Don’t call it an ‘SUV’. That’s the clear message from Ferrari when it comes to its all-new Purosangue model, which the company insists is a ‘high-riding sports car’ rather than a crossover.
While it will be compared against the likes of the Porsche Cayenne, Lamborghini Urus and Aston Martin DBX, Ferrari maintains that the Purosangue (which is Italian for thoroughbred) is designed for driving enjoyment on sealed roads primarily.
President of Ferrari Australasia, Jan Hendrik Voss, explained at the recent Australian debut of the new model at the Universo Ferrari event in Sydney that the Purosangue was never designed with off-road use in mind.

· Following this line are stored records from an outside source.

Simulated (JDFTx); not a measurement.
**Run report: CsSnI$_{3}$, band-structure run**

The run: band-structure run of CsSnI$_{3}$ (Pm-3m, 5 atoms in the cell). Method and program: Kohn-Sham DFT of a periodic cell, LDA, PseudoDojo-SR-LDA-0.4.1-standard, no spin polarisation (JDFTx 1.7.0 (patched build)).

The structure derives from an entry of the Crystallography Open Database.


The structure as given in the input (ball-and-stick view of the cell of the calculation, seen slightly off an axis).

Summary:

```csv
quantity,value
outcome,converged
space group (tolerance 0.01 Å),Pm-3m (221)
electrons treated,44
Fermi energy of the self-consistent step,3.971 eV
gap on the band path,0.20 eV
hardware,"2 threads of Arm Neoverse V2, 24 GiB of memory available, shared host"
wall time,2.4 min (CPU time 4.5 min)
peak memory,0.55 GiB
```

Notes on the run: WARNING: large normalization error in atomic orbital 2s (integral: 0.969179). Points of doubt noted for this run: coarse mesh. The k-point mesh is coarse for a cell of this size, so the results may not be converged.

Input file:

“Everybody needs to make their own decisions, we decided we wanted to build a sports car, that’s the true soul of the car – a thoroughbred,” Voss said. “The objective was not to build a Ferrari SUV, we may play in that segment because it’s a very versatile sports car, but it was not the ambition of the project [to have off-road capability]. The ambition of the project was to stay true to early origins, with Enzo enjoying four-seaters, and now with the technology now ready to make a four-seat sports car we enter, well we create a new segment. The ambition was not to make an SUV, the off-road discussion, yes, you can go off-road but it wasn’t in the set of ambitions we set out to achieve.”
Regardless of Ferrari’s intent, this is the first four-door model the brand has ever mass-produced and the company says it has only made this decision now because technology allows for it to build a bigger model that still performs and handles like a sports car.
To that end, the Purosangue is powered by a 6.5-litre V12 engine, based on the unit found in the 812 Superfast. For this new four-door model it has been tuned to make 533kW of power and 716Nm of torque.
Just as importantly, the handling is taken care of by a new active suspension system that reportedly keeps the Purosangue flatter when cornering, so it doesn’t suffer from bodyroll that typically dulls the handling of SUVs.
Even the design of the body and the unique ‘Welcome Door’ layout – which has rear-hinged rear doors that operate independently of the front doors – has been created to have a shorter wheelbase for more agile handling.
Thanks to all this, the Purosangue has sports car levels of performance – 0-100km/h takes 3.3 seconds, 0-200km/h just 10.6 seconds and it has a top speed beyond 310km/h.